Tarek Zahed’s brother Abdul jailed for 20 months over heroin, cash find

The younger brother of Comanchero boss Tarek Zahed has failed to win a reduced sentence on drug supply charges after police found him with heroin stuffed down his undies.
The Daily Telegraph can reveal Abdul Zahed was sentenced to two-and-a-half-years jail in Bankstown Local Court on August 4 after pleading guilty to drug supply, proceeds of crime and ammunition possession charges stemming from a police operation in January this year.
Abdul was handed a 20-month non-parole period, but lodged an appeal against the severity of the sentence just days later, claiming he’d been dealt with too harshly.
Facing Parramatta District Court last week, Abdul’s legal team asked Judge Stephen Hanley SC to consider reducing his prison sentence for the drug dealing offences.
But Judge Hanley dismissed the appeal, saying if he had sentenced Abdul the 37-year-old would have received a harsher penalty than the one imposed in the Local Court.
A set of agreed facts tendered to the court reveal Abdul was wanted on an outstanding arrest warrant when officers track him down at the Mercure Hotel in Liverpool on the morning of January 20.
The court heard Abdul and a female friend were seen to enter one of the hotel rooms at 5.35am and exit at 3.30 that afternoon.

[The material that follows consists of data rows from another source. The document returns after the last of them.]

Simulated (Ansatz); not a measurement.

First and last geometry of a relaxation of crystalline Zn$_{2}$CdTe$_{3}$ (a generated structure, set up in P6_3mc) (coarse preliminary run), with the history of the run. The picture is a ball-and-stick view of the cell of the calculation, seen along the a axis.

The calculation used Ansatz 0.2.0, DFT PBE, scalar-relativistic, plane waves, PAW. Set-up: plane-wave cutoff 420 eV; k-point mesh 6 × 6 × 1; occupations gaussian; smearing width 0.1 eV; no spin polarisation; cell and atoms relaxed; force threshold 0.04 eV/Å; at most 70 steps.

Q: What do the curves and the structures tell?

The pair caught the lift to the carpark, where Abdul got into a Volkswagen Golf and the woman an Audi A4 sedan. They drove in convoy to Prestons before splitting up.
Detectives followed Abdul to a street in Bankstown, where he parked the car and headed into a nearby house.
Tactical police subsequently surrounded the property and approached the front door, prompting Abdul to run out of the house and try to jump the rear courtyard fence but was grabbed by police. The court heard as officers were grappling with him, Abdul shoved his hands down his underwear and tried to tear open a plastic bag containing 37.45 grams of heroin, but failed. The bag was confiscated by police.
Officers also discovered a $22,125 wad of cash on the ground where Abdul had tried to scale the fence, along with 95 rounds of .22 calibre ammunition in a white Woolworths bag Abdul was seen carrying into the unit when he arrived.